Vincenzo Montella’s second spell at Fiorentina was being billed as a disaster already, the results on paper not looking good at all. Although owner Rocco Commisso had insisted that Montella’s role as coach was not under threat, many pointed to poor results in ill-fated spells elsewhere as a reason why this would not work out.
After four matches, the Viola were sitting bottom of the table with just two points in the bag, but those who had watched the games knew that something special was coming. They had fought bravely during their opening with Napoli, but poor defending and officiating had cost them at least a point.
In their next match the side were unable to match the bright opener as they lost to Genoa, but picked themselves up for a credible 0-0 draw at home to Juventus. Three points were also within touching distance as Fiorentina built up a 2-0 lead versus Atalanta; however, La Dea changed the game with substitutions in the last 10 minutes as they pegged their opponent back to 2-2.
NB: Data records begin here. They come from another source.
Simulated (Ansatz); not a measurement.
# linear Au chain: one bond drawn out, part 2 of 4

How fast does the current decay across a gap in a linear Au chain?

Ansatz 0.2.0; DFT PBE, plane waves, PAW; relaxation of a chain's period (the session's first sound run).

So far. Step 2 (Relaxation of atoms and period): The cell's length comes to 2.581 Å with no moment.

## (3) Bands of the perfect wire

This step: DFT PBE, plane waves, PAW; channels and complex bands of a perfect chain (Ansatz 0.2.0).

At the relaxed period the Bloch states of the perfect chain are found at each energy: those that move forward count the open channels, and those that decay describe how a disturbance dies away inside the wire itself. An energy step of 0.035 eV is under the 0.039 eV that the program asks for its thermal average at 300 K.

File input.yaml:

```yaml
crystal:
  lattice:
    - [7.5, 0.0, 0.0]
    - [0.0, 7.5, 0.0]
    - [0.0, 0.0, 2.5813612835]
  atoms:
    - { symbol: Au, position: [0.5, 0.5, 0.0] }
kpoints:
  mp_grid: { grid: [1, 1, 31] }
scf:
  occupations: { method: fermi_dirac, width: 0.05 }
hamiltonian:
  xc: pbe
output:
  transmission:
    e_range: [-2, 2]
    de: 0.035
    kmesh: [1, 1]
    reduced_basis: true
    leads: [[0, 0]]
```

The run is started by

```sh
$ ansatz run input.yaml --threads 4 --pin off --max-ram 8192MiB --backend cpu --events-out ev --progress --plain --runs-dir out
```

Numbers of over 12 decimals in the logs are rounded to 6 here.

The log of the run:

The jinx was finally broken at home against Sampdoria, as Montella’s men battled to a 2-1 win versus a side struggling mightily under Eusebio Di Francesco.
Then, yesterday evening, the real Fiorentina decided to turn up.
La Viola faced AC Milan at San Siro, with Rossoneri boss Marco Giampaolo fighting for his job after losing three of his first five games at the helm. But the fact that the home side were so poor was largely inconsequential, as for the first time this season, Fiorentina clicked into gear and showed everyone watching exactly what they are capable of.
After a few weeks of work with a side full of new faces, Montella had honed his 3-5-2 formation to perfection. All 10 outfield players knew precisely what was expected of them, working seamlessly as a unit to keep the shape as they played their high-pressing, intelligent passing game.
Supporters of the Tuscan club had never seen their team sign a player with the quality and reputation of Franck Ribery, and he took it upon himself to be the latest in a long line of legends to have wowed the crowd at San Siro. This time, however, the player to receive a standing ovation at the end of the match was wearing the colors of the visiting team — not Milan’s famous red and black stripes — but the home fans applauded him anyway. He deserved it.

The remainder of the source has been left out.